Council Member Laura Morrison was the only one to agree with Zilker in its opposition to the conversion of a shuttered auto repair shop into a neighborhood bar. Lorraine Atherton, back after a failed opposition bid at the Planning Commission, said the Zilker neighborhood would prefer no more than one CS-1 zoned property every 1,000 feet.
Such a guideline would guarantee the type of mixed use, and vertical mixed use, preferred by neighborhoods along South Lamar, Atherton said. That argument resonated with Morrison, who saw issues with entertainment districts coalescing in only a handful of zoning cases.
“I think we have plenty of examples in the city where areas have very quickly turned into entertainment districts, and that’s not a mix of uses,” Morrison said. “There is a propensity in this town, because of an insatiable demand for that kind of area, so it seems to develop and be spawned quite quickly.”

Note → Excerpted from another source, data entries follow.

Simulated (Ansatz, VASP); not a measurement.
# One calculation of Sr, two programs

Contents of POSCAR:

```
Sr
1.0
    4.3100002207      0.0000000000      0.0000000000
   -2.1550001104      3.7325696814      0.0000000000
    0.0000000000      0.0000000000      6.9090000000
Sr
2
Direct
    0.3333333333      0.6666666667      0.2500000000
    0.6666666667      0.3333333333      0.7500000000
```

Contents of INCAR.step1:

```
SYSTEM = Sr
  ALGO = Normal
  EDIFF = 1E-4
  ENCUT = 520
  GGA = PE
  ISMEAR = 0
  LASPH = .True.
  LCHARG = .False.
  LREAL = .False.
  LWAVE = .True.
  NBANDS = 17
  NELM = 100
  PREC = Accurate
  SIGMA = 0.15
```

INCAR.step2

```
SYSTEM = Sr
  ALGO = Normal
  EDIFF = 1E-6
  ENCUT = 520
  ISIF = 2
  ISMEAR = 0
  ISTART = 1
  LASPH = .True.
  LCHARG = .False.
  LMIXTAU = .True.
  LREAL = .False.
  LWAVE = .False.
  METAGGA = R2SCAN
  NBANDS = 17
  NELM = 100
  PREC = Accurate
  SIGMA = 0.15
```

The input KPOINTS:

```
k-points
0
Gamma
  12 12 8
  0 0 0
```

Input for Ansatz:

The issue that resonated with other Council members, and the reason why the case was approved on first reading only, was an interest in creating a public restrictive covenant to limit noise levels at the establishment. As Kareem Hajjar of Hajjar Sutherland Washmon & Peters LLP told Council, the two significant differences between CS and CS-1 are the ability to waive the 50 percent food sales requirement and an 85-decibel sound level limitation.
Under CS-1 zoning, the noise level is limited to 65 decibels.
Hajjar assured Council that the developer of the property had no desire for an outdoor music permit and that music on the patio would be ambient. He pointed out that trains passing through the neighborhood have louder horns than the noise levels that would be produced at the bar.
Neighbors, however, were leery, given their experiences with other venues. Southeast crosswinds could carry music into the neighborhood, they argued.
In his presentation, Hajjar promised a sort of private-public restrictive covenant on the noise issue, giving anyone the right to pursue a case against the bar if it were to exceed the 65 decibel level.
That left too many loose ends, however, for Council. Mayor Lee Leffingwell asked about a conditional overlay that would limit the decibel level. Then, after some discussion involving Council Member Bill Spelman, it was decided a public restrictive covenant, where a noise-limitation pledge would be made to Council, would be preferable. That put the zoning approval on first reading only.
Morrison was skeptical of a noise agreement with Council, even if the noise limitation was carried with the land. Overturning such agreements would require a vote of only four Council members, Morrison said, and that has certainly happened in past cases, where owners had pushed for greater latitude.
The Zilker Neighborhood Association also offered additional suggestions for what Hajjar dubbed the “Big 5” – noise, lighting, parking, security, outdoor music – for the site plan phase.